Nicolas Roeg Quotes & Trivia

Quotes

And later I thought, I can't think how anyone can become a director without learning the craft of cinematography.

Any change in form produces a fear of change, and that has accelerated. Marketing is the death of invention, because marketing deals with the familiar.

But in marketing, the familiar is everything, and that is controlled by the studio. That is reaching its apogee now.

Children's finger-painting came under the arts, but movies didn't.

Fear has many faces.

Here in England, with the war, it was all documentaries and propaganda films, but film hadn't emerged as a whole other discipline of the arts.

I made a film called Bad Timing that I thought everybody would respond to. It was about obsessive love and physical obsession. I thought this must touch everyone, from university dons down. But it had a curious effect on people - I sort of understood afterwards why it wasn't good for the company.

I stayed at MGM for about two years, and in that time I became part of the camera crew and worked my way up to be a focus puller.

I was very glad later when I was directing that I wasn't in the hands of a cinematographer and hoping that he would do it well. I would know what he was doing, and we could discuss how that scene would look.

In life, we all learn from everyone.

It fascinates me now that film has become a university subject; I can't believe it.

Marketing is a very good thing, but it shouldn't control everything. It should be the tool, not that which dictates.

Movies are not scripts - movies are films; they're not books, they're not the theatre.

So quite a lot of people who've come into cinema from the commercials world have had to learn the very fact of what cinematography is over again.

Some people are very lucky, and have the story in their heads. I've never storyboarded anything. I like the idea of chance. What makes God laugh is people who make plans.

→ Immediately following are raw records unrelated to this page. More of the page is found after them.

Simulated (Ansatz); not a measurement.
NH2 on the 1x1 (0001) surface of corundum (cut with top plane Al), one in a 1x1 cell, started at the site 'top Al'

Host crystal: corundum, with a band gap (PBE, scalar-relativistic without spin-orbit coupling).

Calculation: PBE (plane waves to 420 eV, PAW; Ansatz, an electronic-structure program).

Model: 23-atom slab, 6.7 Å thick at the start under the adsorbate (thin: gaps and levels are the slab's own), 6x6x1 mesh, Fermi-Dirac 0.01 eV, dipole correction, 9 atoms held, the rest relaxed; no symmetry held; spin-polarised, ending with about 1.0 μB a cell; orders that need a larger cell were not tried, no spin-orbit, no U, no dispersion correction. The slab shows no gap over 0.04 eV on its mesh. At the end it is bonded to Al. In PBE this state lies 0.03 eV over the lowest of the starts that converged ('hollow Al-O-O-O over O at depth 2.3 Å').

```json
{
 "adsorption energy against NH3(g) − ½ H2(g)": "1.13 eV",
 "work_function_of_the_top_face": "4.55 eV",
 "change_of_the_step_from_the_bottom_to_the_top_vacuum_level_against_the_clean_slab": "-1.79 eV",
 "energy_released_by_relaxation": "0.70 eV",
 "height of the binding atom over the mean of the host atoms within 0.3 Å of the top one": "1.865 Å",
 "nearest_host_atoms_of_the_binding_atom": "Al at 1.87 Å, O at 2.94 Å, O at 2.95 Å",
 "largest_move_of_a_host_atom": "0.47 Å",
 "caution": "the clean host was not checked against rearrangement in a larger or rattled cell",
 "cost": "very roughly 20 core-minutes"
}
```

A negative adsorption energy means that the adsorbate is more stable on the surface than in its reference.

Soon, just as people can now go to Rymans and buy paper to start writing a book, they'll be able to get stuff to start shooting a film.

The great difference between screen acting and theatre acting is that screen acting is about reacting - 75% of the time, great screen actors are great reactors.

The rules are learnt in order to be broken, but if you don't know them, then something is missing.

There was a village watercolour society and they'd come and paint in my field. I watched them from the window, the way they would struggle this way and that to find the perfect moment. God has made every angle on that beautiful, and I felt that tremendously.

They think something's gone wrong, but in Don't Look Now, for instance, one scene was made by a mistake. It's the scene where Donald Sutherland goes to look for the policeman who's investigating the two women.

We're selective about sound, we tune out things, or maybe you overhear something - and that's an area that's as yet totally unexplored.

Years ago I had a house in Sussex, it was like Arcadia, with an old Victorian bridge, a pond and the Downs.

Yes, that's a raw thought, but in detail, I like the idea of human terms of alienation. But it's also about human secrecy.

You make the movie through the cinematography - it sounds quite a simple idea, but it was like a huge revelation to me.

You're dead right, in fact there's a joke with my films: they're like claret, you need to put them down for five years first.